In 2020, Mike Lupica took over a second Robert B. Parker franchise, Paradise, Mass. police chief Jesse Stone. Stone had experienced the most variation over the years since series creator Parker died in 2010, and Lupica was the third author for the character and cast. His first outing was strong, but he faded in 2010's Stone's Throw. The fading continues in Fallout.
Luther "Suitcase" Simpson is one of Jesse's best officers, but he is devastated when his nephew, a star ballplayer, is found dead at the bottom of a bluff. The death has no real signs of foul play, but the young man had a bright future and seemed very level-headed. Jesse believes there's something more than meets the eye.
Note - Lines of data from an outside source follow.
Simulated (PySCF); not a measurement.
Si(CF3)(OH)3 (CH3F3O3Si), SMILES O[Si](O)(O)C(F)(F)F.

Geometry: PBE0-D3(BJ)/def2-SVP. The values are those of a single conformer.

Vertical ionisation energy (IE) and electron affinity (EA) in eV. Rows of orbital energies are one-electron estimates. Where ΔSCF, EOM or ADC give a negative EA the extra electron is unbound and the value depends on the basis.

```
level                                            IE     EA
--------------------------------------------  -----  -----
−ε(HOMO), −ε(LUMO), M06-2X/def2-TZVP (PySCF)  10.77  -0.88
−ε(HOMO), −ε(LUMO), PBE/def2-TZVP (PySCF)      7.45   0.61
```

Then Jesse's predecessor as Paradise police chief, Charlie Farrell, tells Jesse that he's been tracking spam calls that prey on the elderly to defraud them of their money. He thinks he has a lead, but then Charlie is found murdered too. Jesse very much wants to find out what Charlie's lead was and who killed him, while Suitcase and Jesse's assistant chief, Molly Crane, begin to dig into the onion of high school life. But as they try to un-spin the different webs of mystery, they may find them rewoven and ensnaring the three officers themselves.
During much of the late '90s and early ’00s Parker's work was not much more than a cut and paste version of his old self. A reader might wade through a swamp of clever badinage and sangfroidy quips, cameos and walk-ons by previous Parker characters for no real reason whatsoever, scenes and even chapters that had no point. Why? Who knows. Maybe some sense of loyalty to the author himself, a kind of thank-you for some of the absolute gems from earlier in his career. Maybe because of a stubborn belief that at some point, some real thoughts and real insight might coalesce once again from the fog and the half-ass effort in your hands might become something real (Painted Ladies in the Spenser series is a good example of the latter).
Lupica does most of these things in Fallout. There are walk-ons from state police retiree Healy, gangster and pimp Tony Marcus, Jessie's former flame Sunny Randall's former husband Richie Burke, and so on. There is an inexplicable use of Wilson "Crow" Cromartie, a pseudo-Hawk to Jesse's Spenser, and yet another few scenes of Molly Crane desiring Cromartie even though it's already wrecked her marriage, completely implausible connections between events, a girlfriend Jesse kind of likes but will gently move on down the road, and so on.
We would put up with this, more or less, when Parker did it. We were doing it, in a sense, for Parker, for any or all of the reasons above. But as Fallout drags on and on, the reader becomes aware that he or she is making this slog not for Parker, but for Mike Lupica. And there doesn't seem much point to that.
4 comments:
Lupica wrote some good sports-themed books around the turn of the century, but then he started in on Young Adult books.
Perhaps that was his Parker-goes-to-Hollywood moment from which he has not recovered.
I'd never read those; I may have wound up mistaking them for early Harlan Coben, which was sports-themed due to the lead character being a sports agent.
I was talking this over with a college buddy, also a Parker fan, and I advanced the theory that Ace Atkins did the best of all of the Franken-Parkers because he tried to write the characters of Spenser and Spenser's world. Lupica, like most of the others, is trying to write like Parker. Which can be done, but even if it is, so what? Couple hundred pages of imitation?
(All of this excludes Reed Farrell Coleman, who did, basically, I have no effin' idea what.)
In that discussion -- which I may have said before -- my friend eschewed the lot of them by saying, "I don't want to read any of the ghost writers, 'cause the guy I wanna read's a ghost."
Yeah, I have not been keeping up with them for, what, the last decade or so?
I mean, I was keeping up with Parker himself at the end just out of misplaced loyalty.
Also, I'm less and less a fan of modern genre fiction since about 2010 or maybe 2006, so.
I'm a little behind on this one, Padre, forgive me! You're maybe a little hard on late-era Parker - I didn't mind the team-ups, or the odd cameo - but I'd say all of that applies to the post-Parker series writers. (Special shout out to the first guy who wrote the Virgil Cole series: YIKES, was he awful.)
I quit awhile ago, so haven't had the (dis)pleasure of reading Lupica's take on any of the series. Thank you for reaffirming my ignorance. (Heh heh.)